I’m not judging. And I think this goes beyond questions of fidelity, I think it goes in to issues of our individuality. As tools let us always know where our partners and friends are, there is a convenience similar to the way that you have forgotten what it was like arranging a place to meet and having to stick to it. We all send a text now saying we’re a bit late or can we try that Sushi place next door?
There is also an easing, a relief, a reassurance. If my wife is away driving a long route, I do worry about her so in theory being able to see that she’s got there would be good. I can do this, we can do this, but I won’t. If she takes a left turn and wanders off down a scenic route, isn’t that her business? If the scenic route is a euphemism then my heart rate just went up but still, fundamentally, I don’t own her. I need to keep her by making her want to be, not because I’ve got GotchaApp 2.1.

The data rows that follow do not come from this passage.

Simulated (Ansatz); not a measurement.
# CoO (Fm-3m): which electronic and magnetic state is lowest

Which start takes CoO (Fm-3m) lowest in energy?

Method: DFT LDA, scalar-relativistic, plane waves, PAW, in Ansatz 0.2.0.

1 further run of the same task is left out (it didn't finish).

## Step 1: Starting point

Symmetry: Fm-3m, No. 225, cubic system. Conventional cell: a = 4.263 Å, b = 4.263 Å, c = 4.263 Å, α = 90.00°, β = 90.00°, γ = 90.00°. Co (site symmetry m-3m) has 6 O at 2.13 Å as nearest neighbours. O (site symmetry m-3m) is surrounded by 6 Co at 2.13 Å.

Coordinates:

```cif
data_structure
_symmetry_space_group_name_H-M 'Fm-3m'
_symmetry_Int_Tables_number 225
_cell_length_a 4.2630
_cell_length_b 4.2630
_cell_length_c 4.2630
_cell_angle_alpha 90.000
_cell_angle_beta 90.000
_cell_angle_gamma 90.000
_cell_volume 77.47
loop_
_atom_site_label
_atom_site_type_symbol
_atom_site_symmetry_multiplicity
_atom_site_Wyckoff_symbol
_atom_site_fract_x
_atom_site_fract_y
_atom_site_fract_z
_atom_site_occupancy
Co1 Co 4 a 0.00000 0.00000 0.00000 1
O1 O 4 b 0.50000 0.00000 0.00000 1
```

The Atlantic website is less concerned than I am about individuality, it’s initially more concerned with the betrayed spouse. But in a piece that is at first 1984-like worrying, it goes through both the technical and some of the emotional issues – plus for all the tools to help someone catch their partner, it turns out there are tools helping the partner evade detection. Hence The Atlantic’s title of The Adultery Arms Race.
Here’s a taste from the start:
In an earlier era, a suspicious husband like Jay might have rifled through Ann’s pockets or hired a private investigator. But having stumbled upon Find My iPhone’s utility as a surveillance tool, Jay wondered what other apps might help him keep tabs on his wife. He didn’t have to look far. Spouses now have easy access to an array of sophisticated spy software that would give Edward Snowden night sweats: programs that record every keystroke; that compile detailed logs of our calls, texts, and video chats; that track a phone’s location in real time; that recover deleted messages from all manner of devices (without having to touch said devices); that turn phones into wiretapping equipment; and on and on.
Jay spent a few days researching surveillance tools before buying a program called Dr. Fone, which enabled him to remotely recover text messages from Ann’s phone. Late one night, he downloaded her texts onto his work laptop. He spent the next day reading through them at the office. Turns out, his wife had become involved with a co-worker. There were thousands of text messages between them, many X‑rated—an excruciatingly detailed record of Ann’s betrayal laid out on Jay’s computer screen. “I could literally watch her affair progress,” Jay told me, “and that in itself was painful.”